George Osborne proposes £10bn of further welfare cuts as Nick Clegg says "nothing has been agreed"

George Osborne delivering his speech to the Tory faithful

George Osborne said today the government would cut the welfare bill by a further 10 billion pounds over the next year as it seeks to tame a massive deficit. Chancellor of the Exchequer Osborne told the Conservative party's annual conference, in Birmingham, that it was unfair that people in work should earn less than those without jobs.

He also ruled out a so-called "mansion tax" on big houses, a move favoured by the Liberal Democrats though he insisted the wealthy would continue to bear the greatest burden. "The great bulk of savings must come from cutting government spending, not raising taxes," Osborne told delegates in the central English city of Birmingham.

"We have to find greater savings in the welfare bill, £10 billion of welfare savings by the first full year of the next parliament."Osborne indicated that young unemployed people were likely to see reduced housing benefit, while there would be other cuts across the board in Britain's welfare system. "How can we justify that people in work have to weigh up the costs of having another child when those out of work don't?" Osborne added.



The reductions are in addition to the 18 billion pounds in welfare cuts that are already planned by 2015 by the coalition. The Liberal Democrats are opposed to further welfare cuts unless new wealth taxes are also introduced. The Deputy Prime Minister Nick Clegg has said: "Nothing in detail has been agreed on further cuts or savings to welfare" The coalition promised to cut Britain's record deficit when it was elected in 2010 but it has struggled with a double-dip recession in the world's seventh largest economy.

Rachel Reeves MP, Labour’s Shadow Chief Secretary to the Treasury, responding to George Osborne's speech to the Conservative Party conference, said:

"George Osborne’s speech shows he is in complete denial about the failure of his plan. His defensive speech didn't once mention that his policies have seen a double dip recession, one million young people out of work and, as a result, the deficit going up by 22 per cent so far this year. And he failed to mention growth or set out any policies to deliver the jobs and growth we need to get the deficit down.

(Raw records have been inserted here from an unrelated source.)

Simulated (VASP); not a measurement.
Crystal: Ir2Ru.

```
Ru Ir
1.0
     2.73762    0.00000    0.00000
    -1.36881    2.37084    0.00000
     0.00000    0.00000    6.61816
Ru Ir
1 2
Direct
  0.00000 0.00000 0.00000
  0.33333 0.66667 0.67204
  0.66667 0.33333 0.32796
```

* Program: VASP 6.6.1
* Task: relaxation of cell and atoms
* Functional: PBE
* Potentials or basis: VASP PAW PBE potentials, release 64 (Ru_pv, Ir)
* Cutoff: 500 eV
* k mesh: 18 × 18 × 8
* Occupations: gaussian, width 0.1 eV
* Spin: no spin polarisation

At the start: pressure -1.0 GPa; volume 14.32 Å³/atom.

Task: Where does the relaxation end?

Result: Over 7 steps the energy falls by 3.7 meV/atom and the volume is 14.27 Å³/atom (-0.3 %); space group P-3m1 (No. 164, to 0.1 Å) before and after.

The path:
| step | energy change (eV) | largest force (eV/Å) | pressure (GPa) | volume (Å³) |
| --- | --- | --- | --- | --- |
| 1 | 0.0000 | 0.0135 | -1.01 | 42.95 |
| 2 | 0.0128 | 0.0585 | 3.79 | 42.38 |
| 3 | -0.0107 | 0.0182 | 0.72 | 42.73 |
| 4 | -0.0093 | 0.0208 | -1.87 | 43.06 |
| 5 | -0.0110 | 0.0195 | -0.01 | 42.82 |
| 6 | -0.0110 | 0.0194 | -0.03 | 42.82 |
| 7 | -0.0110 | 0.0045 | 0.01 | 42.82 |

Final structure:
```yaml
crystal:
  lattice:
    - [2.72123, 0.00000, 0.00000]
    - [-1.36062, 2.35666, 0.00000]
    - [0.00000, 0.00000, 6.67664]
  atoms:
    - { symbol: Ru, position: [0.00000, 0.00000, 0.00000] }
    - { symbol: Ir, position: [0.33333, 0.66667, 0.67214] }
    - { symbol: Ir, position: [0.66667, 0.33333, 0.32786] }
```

“The reason why George Osborne has been forced to talk about billions more cuts into the next Parliament is because his failure to deliver economic growth means he will break his promise to balance the books by 2015. There do need to be savings in the welfare budget, but the benefits bill is soaring under this Government because unemployment is so high.

“He will never be a One Nation Chancellor when he is pressing ahead with a tax cut for millionaires while asking millions of pensioners and families to pay more. And while he talked about work incentives his deep cuts to tax credits have left thousands of working parents better off if they quit their jobs."


As a point of clarification, although we published Ms Reeves comments in full, the national debt is rising by 22% and not the deficit as Ms Reeves has claimed.